Calls to Expand Club Continue
UNITED NATIONS — Make more room at the head table.
That’s the message from a number of nations that feel left out of the powerful, 15-member Security Council, which makes weighty decisions about war and peace.
Expanding the council has been discussed for so long that the Open-Ended Working Group for Security Council Reform is known around U.N. headquarters as the Never-Ending Working Group.
“Since I joined the U.N. 36 years ago, there has been a financial crisis and people talking about reforming the Security Council, but nothing has changed,” said Samir Sanbar, a retired senior U.N. official.
But if Secretary-General Kofi Annan has his way, an expanded Security Council will be part of his legacy when his second term ends in 2006. Last year, he appointed a panel to develop a proposal to make the council reflect today’s world.
The five permanent members that can veto a resolution are the World War II victors that held sway when the U.N. was created in 1945: the United States, Britain, France, China and Russia. The 10 other members are selected from each region of the world for two-year seats.
There were 51 members when the U.N. was created. Today there are 191, which means a long time between terms on the council -- and a larger number of developing countries that feel underrepresented.

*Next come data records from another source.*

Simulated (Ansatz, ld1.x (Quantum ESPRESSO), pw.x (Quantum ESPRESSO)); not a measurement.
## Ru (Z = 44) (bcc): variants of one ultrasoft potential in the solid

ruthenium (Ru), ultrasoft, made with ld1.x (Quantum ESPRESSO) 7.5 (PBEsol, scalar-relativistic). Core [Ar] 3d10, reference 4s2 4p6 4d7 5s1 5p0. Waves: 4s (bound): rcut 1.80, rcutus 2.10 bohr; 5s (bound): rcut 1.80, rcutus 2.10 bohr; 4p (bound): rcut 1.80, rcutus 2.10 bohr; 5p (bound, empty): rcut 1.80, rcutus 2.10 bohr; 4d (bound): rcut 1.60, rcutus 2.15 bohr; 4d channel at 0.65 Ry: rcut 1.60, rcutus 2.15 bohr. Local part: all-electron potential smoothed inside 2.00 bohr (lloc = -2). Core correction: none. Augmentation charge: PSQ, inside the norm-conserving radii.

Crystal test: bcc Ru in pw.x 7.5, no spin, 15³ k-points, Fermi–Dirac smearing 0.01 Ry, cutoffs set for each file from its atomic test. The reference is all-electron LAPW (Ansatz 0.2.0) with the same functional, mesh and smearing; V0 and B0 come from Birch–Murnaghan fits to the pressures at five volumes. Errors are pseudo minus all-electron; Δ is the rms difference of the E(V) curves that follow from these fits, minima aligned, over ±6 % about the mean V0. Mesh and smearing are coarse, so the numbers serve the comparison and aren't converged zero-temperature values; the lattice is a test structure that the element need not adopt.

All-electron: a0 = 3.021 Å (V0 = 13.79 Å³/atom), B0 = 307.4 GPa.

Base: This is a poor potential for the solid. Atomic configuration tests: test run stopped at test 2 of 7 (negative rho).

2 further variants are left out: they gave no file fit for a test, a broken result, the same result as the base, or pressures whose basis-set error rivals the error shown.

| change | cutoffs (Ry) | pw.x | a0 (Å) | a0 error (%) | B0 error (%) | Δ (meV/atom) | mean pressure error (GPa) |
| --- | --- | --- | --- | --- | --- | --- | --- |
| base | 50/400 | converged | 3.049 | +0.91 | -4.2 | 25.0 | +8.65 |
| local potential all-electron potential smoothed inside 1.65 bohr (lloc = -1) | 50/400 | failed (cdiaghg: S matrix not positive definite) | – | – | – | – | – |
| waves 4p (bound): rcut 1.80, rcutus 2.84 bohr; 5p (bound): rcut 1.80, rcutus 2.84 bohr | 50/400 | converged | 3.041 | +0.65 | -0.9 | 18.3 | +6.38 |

Japan, which gives more money to the United Nations than Britain, France, China and Russia combined, thinks it deserves a permanent seat. Not having one is tantamount to “taxation without representation,” Japanese officials say.
During the 2000 Millennium session of the General Assembly, nearly 100 countries said they supported the expansion of the Security Council.
But nothing has happened.
If there is one lever for change, it is Annan’s High Level Panel on Threats, Challenges and Change, which is to deliver its report in December.
The panel is studying three proposals for reform. The first is sometimes called the “quick fix,” which would simply enlarge the permanent group to include large, powerful nations from each region, probably India, Japan, Germany, Brazil and South Africa or Nigeria.
On Monday, British Prime Minister Tony Blair backed India for a seat. “India is a country of 1.2 billion people. For India not to be represented on the Security Council is ... not in tune with the modern times in which we live,” he said.
The second proposal would expand the number of nonpermanent members.
But the panel reportedly favors a third way: creating a category of seven or eight “semi-permanent” members from each region that would hold their seats for renewable terms of four or five years. Only the permanent five would have veto power.
The third way is preferred by such countries as Egypt, Italy, Mexico and Pakistan, which would be sidelined otherwise. But those that have a chance of getting a permanent seat are working together to head it off. During the General Assembly session Tuesday, the leaders of Japan, Germany, India and Brazil held a mini-summit to coordinate their campaign. They issued a joint communique declaring their readiness to take their rightful seats -- along with Africa -- at the diplomatic table.
Any decision by the panel would require the General Assembly’s approval. The decision could come next year but probably won’t happen at all. Top U.N. officials laugh when asked whether change will really come about after all these years. The club, they say, is constructed so that it can’t reform itself.
“None of the permanent members are going to give up their power,” said David Malone, a former Canadian ambassador and a U.N. watcher at the International Peace Academy.
“And why should they? The U.N. is about political power. It’s not a democracy.”